Technology outwits the regulators. Hub-and-spoke routing and
yield-maximizing pricing schemes concocted on supercomputers that
shattered the old Civil Aeronautics Board's point-to-point vision of
how air travel should operate, and at what price. The FCC's vision of
"local" broadcasting provided by a few, community-based stations
collapsed when Ted Turner began bouncing his UHF station off a
satellite and back down to cable systems nationwide. And billions of
dollars of commission-prescribed prices will soon have to be
rejiggered because smart-aleck programmers have worked out how to
transmit two-way voice conversations live over the Internet. The
commission's policy is to price voice connections about $ 4 an hour
higher than "date," but digital technology obliterates the
distinction.
Regulators are cannibals. As commissions proliferate, they undercut
each other. Long distance phone companies and "access providers" like
Teleport expand under lenient federal control -- at the expense of
local phone companies kept on a tighter leash by state commissions.
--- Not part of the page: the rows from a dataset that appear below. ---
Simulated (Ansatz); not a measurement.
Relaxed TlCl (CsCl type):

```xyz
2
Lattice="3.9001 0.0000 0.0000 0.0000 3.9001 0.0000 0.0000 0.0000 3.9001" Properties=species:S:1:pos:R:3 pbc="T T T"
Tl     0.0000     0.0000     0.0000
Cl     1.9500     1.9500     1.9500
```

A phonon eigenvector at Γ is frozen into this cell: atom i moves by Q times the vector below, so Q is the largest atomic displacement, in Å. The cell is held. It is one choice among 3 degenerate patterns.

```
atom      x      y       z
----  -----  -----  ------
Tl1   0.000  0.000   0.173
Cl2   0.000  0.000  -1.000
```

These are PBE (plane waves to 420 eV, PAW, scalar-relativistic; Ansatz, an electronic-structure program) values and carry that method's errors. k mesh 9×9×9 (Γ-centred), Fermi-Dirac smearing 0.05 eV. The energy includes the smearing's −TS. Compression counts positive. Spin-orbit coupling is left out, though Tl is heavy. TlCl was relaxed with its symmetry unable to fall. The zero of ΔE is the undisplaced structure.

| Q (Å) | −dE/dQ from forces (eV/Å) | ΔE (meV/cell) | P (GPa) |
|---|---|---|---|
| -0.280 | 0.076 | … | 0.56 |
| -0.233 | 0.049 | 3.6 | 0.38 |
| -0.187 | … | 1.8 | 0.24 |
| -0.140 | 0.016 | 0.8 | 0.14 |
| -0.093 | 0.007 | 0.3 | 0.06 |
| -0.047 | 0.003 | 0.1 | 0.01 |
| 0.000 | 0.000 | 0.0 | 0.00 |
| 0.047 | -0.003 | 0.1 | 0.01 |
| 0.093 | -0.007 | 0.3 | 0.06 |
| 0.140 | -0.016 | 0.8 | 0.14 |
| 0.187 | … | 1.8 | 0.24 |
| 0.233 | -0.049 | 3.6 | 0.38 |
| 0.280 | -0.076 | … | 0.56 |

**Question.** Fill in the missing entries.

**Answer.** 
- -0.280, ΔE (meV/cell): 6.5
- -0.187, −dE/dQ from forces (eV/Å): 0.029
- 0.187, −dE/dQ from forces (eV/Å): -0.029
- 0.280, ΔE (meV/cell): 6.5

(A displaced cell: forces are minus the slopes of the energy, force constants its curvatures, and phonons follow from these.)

Wireless phone service has been almost completely deregulated by its
federal regulators, so it grows far faster than service by way of
telephone pole, which remains heavily regulated under the price
regulation maintained by one bureau of the FCC. Direct broadcast
satellite, cable's competitor, is booming under the hands-off watch of
another bureau of the same federal commission.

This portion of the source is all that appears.